You’re ready to get started with writing workshop, but you have one nagging question looming in the back of your mind: What is the rest of the class doing while you’re holding student conferences? Fear not! Here are some ideas for how to manage your class during writing workshop.
Students should understand completely the routines and protocol of your classroom. Make sure your students know what to do if:
- they need to use the rest room
- they have a question about what they are doing
- what to do when they have finished a task
Just like at the start of the school year, you’ll want to teach routines. Spend a few days with workshop running prior to even conferencing with students. This will assure they will have you available to redirect them.
Do they know what to do?
Make sure your students are clear on what they are required to do each day you have workshop.
Generally, I find it easiest to start with a mini lesson and quick task that students can complete to practice a particular writing skill or strategy. That’s the first activity of the workshop. Then, I list a series of writing tasks that they should be working on. You can use a hierarchy of tasks — so the most pressing items will be at the top of the list.
For example, your mini lesson might be about sentence variety. The task of the day is for your students to revise a piece of their own writing to show sentence variety. What’s next? Provide a list on your white board.
It might look like this:
- complete the mini lesson task for today
- work on/ complete the first draft of your narrative
- choose one paragraph of your narrative and review the sentence variety. Can you improve it? Add your revisions to your draft.
- choose three vocabulary words from this week’s word study. Create a three panel cartoon strip using those words.
You’ll notice that the items at the top of the list are more important in having students move toward a completed writing assignment (in this case a narrative). I think of the last item in the list of tasks as a “dessert.” If students had their way, they’d go for the cartoon — since drawing is such fun! If students work their way through the list, they will make progress on their writing tasks, apply the new skill learned, and gain writing confidence.
You can use choice boards, journal prompts, mentor sentences or other writing activities as options.
You can leave the same list up for several days, just making sure that you are monitoring progress.
An important note:
Be sure that the work your students complete during workshop is meaningful and important! Students know when they are simply given busy work.

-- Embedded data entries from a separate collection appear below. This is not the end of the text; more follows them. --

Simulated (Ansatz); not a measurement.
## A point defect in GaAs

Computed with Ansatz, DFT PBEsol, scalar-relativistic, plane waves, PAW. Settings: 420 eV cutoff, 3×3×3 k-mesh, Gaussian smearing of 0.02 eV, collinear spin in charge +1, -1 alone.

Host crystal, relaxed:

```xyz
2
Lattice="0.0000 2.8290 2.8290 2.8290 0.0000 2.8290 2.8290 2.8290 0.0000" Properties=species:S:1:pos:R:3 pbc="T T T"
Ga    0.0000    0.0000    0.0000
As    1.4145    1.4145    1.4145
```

This is key! We know that our students can “work” diligently with their heads down, looking like they are working like dogs — yet — not!
Using an exit card at the end of each workshop class helps you keep tabs on what students are doing — and lets them know that you will be checking on their progress.
You don’t have to use exit cards, though. Students can provide you with their mini lesson task of the day, a draft of a paper, a piece of revision, or just an index card with a “workshop report” jotted down on it.
Student accountability is also improved with timelines. Hold your students to due dates. This helps them stay focused, and it will help writing assignments get finished. (Haven’t we all be stuck in the writing assignment that never ends?!) Depending on your class, it can be helpful for the timeline to be on the short side — it will put a little energy behind their work!
If you don’t already know, I am a huge proponent for checklists! They are fabulous time savers and a wonderful way for you to keep track of your students’ progress on any number of things.
Checklists are a perfect addition to writing workshop. Use them to:
- check when and how often you conference with students
- monitor student progress on project
- on-demand formative assessments
- behavior notations
I especially love them for keeping track on how often you conference with students. It’s easy to spend lots of time with a handful of students and barely any with others. By keeping track on a checklist, you’ll be sure to meet with all of your students.
When your students notice that you’re making notations on your clipboard (even if you just pretend to!), they will pay attention to their work in class! Plus, you are gathering data on your students’ work habits, which means you’ll be able to help them adjust how they spend their time in class.
The primary activity that your students should be engaged in during writing workshop should be, of course, writing. If you place a priority on writing, honor the time your students are working, encourage and engage them in the very difficult and very real process of writing, your students will value the time in workshop as well and grow as writers.
What other ideas do you have for student activity during workshop time?